Wednesday, September 14, 2011

"Never look down on anybody unless you're helping him up." ~ Jesse Jackson Who are you helping up?

This is a scarily relevant question for me. For the past year, I could be the poster child for helping behavior. Maybe not the kind of helping that the prompt is hoping to elicit, which I imagine to be the mentoring/working in a soup kitchen type of helping, but helping nonetheless.
I moved my 88-year-old blind and hard-of-hearing mother from her own home in Florida to a senior retirement center in Macon in June of 2010. Let me preface this by saying that I love my mom dearly, but we’ve never been extremely close or compatible and I do admit to some trepidation as to how this move would impact my life. I calmed those fears with images of my mother making new friends her own age, swapping life stories, knocking on each other’s doors for afternoon tea. And as she increased her social interaction, I pictured myself gracefully bowing out, dropping by once or twice a week to visit, pay her bills, take her grocery shopping.

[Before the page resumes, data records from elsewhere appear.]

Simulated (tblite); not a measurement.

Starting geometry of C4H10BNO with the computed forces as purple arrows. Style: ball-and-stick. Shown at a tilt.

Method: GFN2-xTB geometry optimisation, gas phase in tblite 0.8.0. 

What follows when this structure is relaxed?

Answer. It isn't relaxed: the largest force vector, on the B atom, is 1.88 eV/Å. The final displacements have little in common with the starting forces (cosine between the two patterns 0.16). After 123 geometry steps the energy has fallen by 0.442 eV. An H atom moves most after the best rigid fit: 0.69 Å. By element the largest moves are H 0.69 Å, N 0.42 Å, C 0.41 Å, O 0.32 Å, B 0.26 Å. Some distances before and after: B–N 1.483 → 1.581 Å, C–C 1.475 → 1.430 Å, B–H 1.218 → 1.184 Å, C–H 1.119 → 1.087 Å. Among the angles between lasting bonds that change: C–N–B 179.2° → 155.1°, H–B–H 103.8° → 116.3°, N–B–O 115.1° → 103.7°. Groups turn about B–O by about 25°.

Unfortunately, those visions haven’t come to fruition and I still find myself stopping at her apartment every day after work. The social interaction, with the exception of her lunch hour in the dining room, is non-existent. As I arrive on pretty days, I see many of the elderly ladies sitting outside, chatting and laughing. But my mother is alone in her apartment, listening to her talking books. She’s never been an outdoor person—too hot, too cold, too windy, too buggy—you get the picture. (Am I really her daughter?) The fact that she can’t see and has fallen twice also plays a big role in her reluctance to venture out. She’s very dependent on my visits, requesting that I call her if I can’t stop, which deters me from calling because I then have to come up with a viable “reason.”
I never know how long I’ll be there or what I’ll find when I stop. One day she had accidentally dumped an entire new box of detergent between her washer and dryer, which reside in a hallway closet.  I  wrestled the machines out of the closet, cleaned up the soap, and wrestled them back in again. Another day, deciding to rearrange things, she had emptied her entire clothes closet on her bed, forgetting that she couldn’t see to match up the pants and blouses again. I’m Ms. Fix-It for any broken items (or items that she thinks are broken due to operator error).  I’ve learned to interpret the numerous financial statements she receives for her complicated system of stocks and bonds, and I often repeat those figures over and over again to an 88-year-old mind that now hopelessly scrambles numbers.
She imparts a sense of urgency to all awaiting tasks. One afternoon, when I got up to leave after an extended visit, she said, “Oh, I wanted you to sew this button on my blouse.”  My heart sinking and my stomach growling for dinner, I asked, “How about if I do that tomorrow?” She hesitated. “Well… I was hoping you could do it today.”  So I caved, all the while thinking of her closet full of clothes and wondering why, in her mind, this blouse had to be repaired NOW.
My mother has always enjoyed telling stories, repeating her favorite tales over and over again whether the listener has heard them before or not. Aging has exacerbated that quality, and her forgetfulness causes her to change the details or even switch the people involved. I listen without correcting or interrupting, even when the story is sometimes repeated twice or (God help me) three times in the same conversation.
So before you nominate me for sainthood, let me just say that my helping behavior produces a veritable cornucopia of feelings and emotions, and they aren’t all pretty.  I’m often struggling to keep the impatience out of my voice. I’m fighting the resentment over the loss of “me” time, and then feeling guilty and selfish over that very resentment. And all the while, I’m sad to see her confusion and helplessness, worried over whether she’s really happy—and wondering what I’ll be like in MY old age.